For some years now, diesel particulate filters (DPFs) have been fitted to all diesel cars; it’s been part of the UK MoT test since 2013. In short, these devices capture and store soot produced by diesel engines in order to reduce emissions.
The catch with DPFs is that they only have a limited capacity and at some point the excess soot needs to be burned off. In order to do that, the car needs to be driven for around 15 to 20 minutes at 2,500rpm or higher. This process is known as DPF regeneration.
The Independent Garage Association (IGA) has warned that if people are only using their diesel cars for short journeys during the lockdown, though, their DPFs might not be able to regenerate. The organisation advises owners of modern diesel cars to avoid using them for trips of less than 10 to 15 miles in order to avoid clogging up the DPF.

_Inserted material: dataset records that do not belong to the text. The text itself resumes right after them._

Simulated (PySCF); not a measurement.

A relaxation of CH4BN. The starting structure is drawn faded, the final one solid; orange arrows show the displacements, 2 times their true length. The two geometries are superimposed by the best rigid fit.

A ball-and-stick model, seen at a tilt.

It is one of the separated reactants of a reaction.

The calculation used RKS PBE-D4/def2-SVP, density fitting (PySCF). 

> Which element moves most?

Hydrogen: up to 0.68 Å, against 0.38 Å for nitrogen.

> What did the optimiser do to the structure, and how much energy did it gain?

When a DPF has built up too much soot and hasn’t been able to burn it off, a warning light will come on. If this happens, you should not use your car at all until you can get it looked at by a garage.
It may be possible for a mechanic to use specialist equipment to carry out a forced DPF regeneration, which is the ideal outcome. If this can’t be done, though, a whole new filter may be required, and this can cost up to £3,000.
If drivers ignore the warning light and carry on using their car with a full DPF, they risk blocking the DPF altogether, in which case the car will enter limp-home mode.
If drivers of diesel cars are in any doubt about the state of their DPF and are unsure what to do, the IGA advises them to call a garage and seek expert mechanical advice.